RL in XChannnel
Introduction
XChannel is an in-store marketing platform that targets customers with contextual offers when they are shopping. To this end, we use the customer’s location within the store to predict their shopping interests, and use store offers (coupons) to influence their shopping decisions. Merchants or brands set up various types of campaigns via our dashboard, and monitor their performance in near real-time.
XChannel supports 3 types of in-store campaigns:
- Proximity based campaigns
- Social Campaigns
- Proximity based Social Campaigns
In all these campaigns, we are faced with a few key decisions when it comes to engaging customers. Some of these decisions are:
- Should we engage a customer – Though we use the presence of a shopper in a particular shopping aisle as the primary signal for engaging them, we use a few secondary indicators as well. Sending in-store offers is fraught with risk when it comes to relevance and potential negative customer experience.
- When do we engage them? – Once we decide to engage a customer, the next decision is when. One of the challenges in this context is to disambiguate between someone who is just walking by an aisle or who is just cursorily interested in a product, from someone seriously interested in buying a product in that aisle. It is intuitive to think that the length of their stay in a shopping aisle is indicative of their seriousness of shopping intent.
- Which offer to engage them with? – XChannel allows multiple offers to be associated with a campaign. So the exact offer to target the customer with is chosen dynamically based on the likelihood of its acceptance.
We use our Machine Learning model to predict the responses before deciding on whether, when and how to engage them.
Learning Challenges
Traditional learning algorithms use Supervised Learning and use lots of labeled training data. In the in-store targeting world, collecting this data is challenging for a few reasons.
- Cost of Learning – The data collection exercise requires us to run through various data combinations so that they cover all possibilities. So a lot of campaign targeting is wasted just to collect the data. This also means that we may end up with a lot of poor customer experience up-front, just to improve future customer experience.
- Learning become irrelevant – The products associated with a campaign, and the campaign itself keep changing from time to time. Typical campaigns don’t last more than a few weeks. So by the time we collect the data, it can become less relevant since the campaign itself may have changed.
- Too many variables – The above two problems are exacerbated by the fact that we need to collect data for a campaign across too many variable which includes among others Customer data, campaign data and store data. All this data along with engagement data explodes the various combinations of data required to train the model using Supervised Learning methods.
All the challenges above with data collection made us look at Reinforcement Learning (RL) as an alternative. RL has been gaining a lot of popularity in the last few years ever since the folks at DeepMind trained an RL agent to play the Atari game in 2013. It has shown tremendous potential in its ability to learn online through “trial and error”.

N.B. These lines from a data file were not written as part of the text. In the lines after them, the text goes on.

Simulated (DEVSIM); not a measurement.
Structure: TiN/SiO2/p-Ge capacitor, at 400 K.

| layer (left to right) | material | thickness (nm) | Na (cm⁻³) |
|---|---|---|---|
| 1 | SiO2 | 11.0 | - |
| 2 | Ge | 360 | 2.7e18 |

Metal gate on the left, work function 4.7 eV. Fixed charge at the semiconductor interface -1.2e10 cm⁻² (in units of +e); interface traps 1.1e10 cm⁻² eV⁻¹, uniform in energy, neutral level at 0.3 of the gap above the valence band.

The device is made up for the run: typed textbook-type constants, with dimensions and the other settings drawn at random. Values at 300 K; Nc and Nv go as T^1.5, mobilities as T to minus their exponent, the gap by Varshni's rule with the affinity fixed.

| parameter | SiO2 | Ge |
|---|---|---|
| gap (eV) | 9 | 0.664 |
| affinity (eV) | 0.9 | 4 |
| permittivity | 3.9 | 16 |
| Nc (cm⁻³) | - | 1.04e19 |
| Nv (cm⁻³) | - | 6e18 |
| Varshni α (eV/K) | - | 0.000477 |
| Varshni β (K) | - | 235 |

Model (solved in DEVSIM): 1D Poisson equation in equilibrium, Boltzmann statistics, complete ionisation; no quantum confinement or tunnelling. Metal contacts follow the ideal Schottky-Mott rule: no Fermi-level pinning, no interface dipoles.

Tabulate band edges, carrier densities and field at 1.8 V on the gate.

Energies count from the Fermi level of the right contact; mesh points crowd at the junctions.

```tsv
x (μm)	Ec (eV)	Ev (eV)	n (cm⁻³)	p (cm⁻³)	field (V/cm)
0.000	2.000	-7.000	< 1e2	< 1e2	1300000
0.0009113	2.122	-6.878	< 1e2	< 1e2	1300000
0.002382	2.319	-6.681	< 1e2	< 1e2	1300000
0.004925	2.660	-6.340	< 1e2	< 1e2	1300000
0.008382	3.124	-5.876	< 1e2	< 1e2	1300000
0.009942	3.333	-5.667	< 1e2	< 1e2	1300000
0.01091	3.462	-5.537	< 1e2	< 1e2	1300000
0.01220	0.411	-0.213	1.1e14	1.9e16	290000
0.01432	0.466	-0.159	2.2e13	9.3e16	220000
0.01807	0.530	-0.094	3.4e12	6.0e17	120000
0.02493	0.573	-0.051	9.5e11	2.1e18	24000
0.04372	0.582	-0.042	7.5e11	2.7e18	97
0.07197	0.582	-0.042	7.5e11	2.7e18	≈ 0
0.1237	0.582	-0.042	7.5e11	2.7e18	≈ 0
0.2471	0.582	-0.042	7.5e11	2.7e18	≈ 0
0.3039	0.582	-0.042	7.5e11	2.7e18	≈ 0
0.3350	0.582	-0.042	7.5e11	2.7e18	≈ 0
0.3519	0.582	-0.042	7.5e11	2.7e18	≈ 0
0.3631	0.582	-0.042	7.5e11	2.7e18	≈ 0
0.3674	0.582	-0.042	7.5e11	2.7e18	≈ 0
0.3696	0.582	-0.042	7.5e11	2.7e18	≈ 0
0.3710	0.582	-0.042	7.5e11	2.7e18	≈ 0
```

A Short Intro to Reinforcement Learning
Reinforcement Learning is a branch of machine learning that has its foundation in behavioral psychology. In RL, an agent learns by interacting with its environment, observing the results of these interactions and receiving a (positive or negative) reward in the process. This way of learning mimics the fundamental way in which humans (and animals alike) learn.
RL algorithms are used to solve problems which are modeled as Markov Decision Process (MDP) which is a Discrete Time Stochastic Control Process. MDP’s are commonly used for solving sequential decision making problems under stochastic conditions. In other words, MDP’s provide a mathematical framework for modeling problems where we need to take a series of decisions in such a way as to maximize some reward. But since the environment is stochastic, the outcome of each of these decisions are partly random, and partly based on the decision taken.
The key elements of an MDP are an Environment and an Agent (Fig 1). The Environment may be a game, or a robot, or in our case, an ad delivery system. The agent may be a software system that is learning to interact with the environment through periodic actions, and gains rewards in the process.
When the agent interacts with the environment through its action, the environment transitions to a new state. This transition is sometimes associated with a reward. The agent uses this reward to learn more about the environment. The goal of RL is to train a software agent to interact with the environment in such a way that it can maximize future reward. The series of actions taken by the agent is called a policy and the policy that maximizes future reward is called the “optimal policy”. So the RL algorithms attempt to learn the optimal policy for a stochastic environment, which can be modeled as an MDP, by interacting with it through “trial and error” (a.k.a. exploration and exploitation) and observing the reward obtained in the process.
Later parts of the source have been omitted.